Nice is not a compliment.
I recently got a text from a former f*ck buddy. In it, he told me about his work, what he’s been listening to lately, and how he’s “seeing a girl on the weekends.” I responded that I was happy for him and that I hoped she was good to him.
“She’s nice,” he said. As I cringed, unable to instantly respond, he sent another text, “I think that’s important.” Nice.
Last spring, almost six months after finding out that my husband had cheated on me, we met up at a café in Paris. I had not forgiven him and it wasn’t meant to be a friendly chat but rather, one of business: We had to discuss how we were going to handle our divorce, who was going to pay what, and if it would be easier to get divorced in the U.S. or France.
At one point, for a reason I still don’t know, I asked him about the 21-year-old he had left me for — 27 years his junior, mind you. He paused, took a drag of his cigarette, and smiled that sort of smile that comes with people who are newly in love.
“She’s nice,” he said. “She’s easy, so it’s easy to be with her. She’s simple and uncomplicated. It’s nice.” Nice.
I have heard this adjective used often — far too often. I haven’t heard it just from exes, past lovers, former f*ck buddies, or even on that rare occasion when you run into a one-night stand and you’re forced to make small talk as you inquire about their relationship status. I've also heard it from both male and female friends. I’ve also, in my life, used the word “nice” to describe someone, knowing full well what I meant when I chose the adjective "nice."

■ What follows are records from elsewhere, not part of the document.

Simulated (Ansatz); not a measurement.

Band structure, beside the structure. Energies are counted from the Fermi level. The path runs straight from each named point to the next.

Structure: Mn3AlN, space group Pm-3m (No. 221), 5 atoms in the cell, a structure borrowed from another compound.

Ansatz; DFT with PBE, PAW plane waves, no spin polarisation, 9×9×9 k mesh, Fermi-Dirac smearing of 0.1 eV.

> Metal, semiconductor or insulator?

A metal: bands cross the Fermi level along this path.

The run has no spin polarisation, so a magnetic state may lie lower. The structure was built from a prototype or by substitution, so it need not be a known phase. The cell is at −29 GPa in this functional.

Nice is not a nice word. It’s far from flattering. It offers nothing substantial. But nice is safe.
Someone who’s nice isn’t going to rip your heart from your chest and stomp on it before your eyes.
Someone nice isn’t going to throw a dinner plate out the window in the middle of a fight.
Someone nice isn’t going to run off to Myanmar at a moment’s notice and text you when they land that they’ll be back — someday, but they’re just not sure when.
Someone nice isn’t going to stand up in a boat, and rock it back and forth until you’re both in the water. Someone nice wouldn’t dare to do such a thing.
I have never loved someone I described as nice. They've all been so much more than that.
Nor have I ever been loved by anyone who would call me nice. I’ve been called complicated, complex, a firecracker, too independent for my own good, feisty, defiant, and even scary.
I’ll never forget the night I was lying on the floor with my ex after a heated argument had ended in us having sex on the floor. He reached out to me and put his hand on my bare chest, reaching around to find my heartbeat.
“You scare me sometimes,” he said. I turned to look at him and asked him why. “Because there’s an element of danger in loving you.” I laughed, thinking he was being melodramatic. When he found my heart, he pulled himself closer to me and put his ear up to it, listening to the way it raced, as post-orgasm hearts tend to do.
“I guess that’s better than being called 'nice,'” I said, rolling away. I guess a nice person wouldn’t have rolled away; a nice person would have lay there and let him listen to their heartbeat longer.
So when he sat across from me in Paris that night and called the new girl in his life “nice,” I immediately thought of that night.
When I got the text the other day from a boy I met in Barcelona and read the word “nice” as the description for the new lady in his life, I wondered if it would be easier, at least in regards to relationships, if I could just be nice.
If I could be the type of person who stands on the shore hoping the waves will steady themselves instead of being the one in the middle of the ocean creating them. If, when people asked my past loves to describe me, could all of me could be encompassed into that one word: Nice.
But then I came to my senses: I don’t want to be nice.
Nice is agreeable. Nice is appropriate. Nice is polite. Nice people say “yes” when they mean “no.” Nice is flat and mute; it has no extremes, and even the color of gray that would represent the word “nice” would be the dullest gray to ever exist.
Nice has no life, no embodiment. Nice has no soul.
“Who the hell wants to be described as ‘nice,’ Amanda?” asked my friend Jules, after the topic came up earlier today. She then proceeded to list off all the people that would never be described as nice.
Will we remember Senator Elizabeth Warren as nice? No; we’ll remember her for persisting. Will we remember Amelia Earhart as nice? No; we’ll remember her a fearless pioneer. Will we remember Gloria Steinem as nice? No; we’ll remember her as a champion for women’s equality.
There are thousands of adjectives in the English language. Thousands. And while not every one of them can be used to accurately describe me, or any of us for that matter, the one that absolutely destroys me is the word “nice.”
I’m not nice. I don’t want to be nice. And, when you really think about it, you don't want to, either.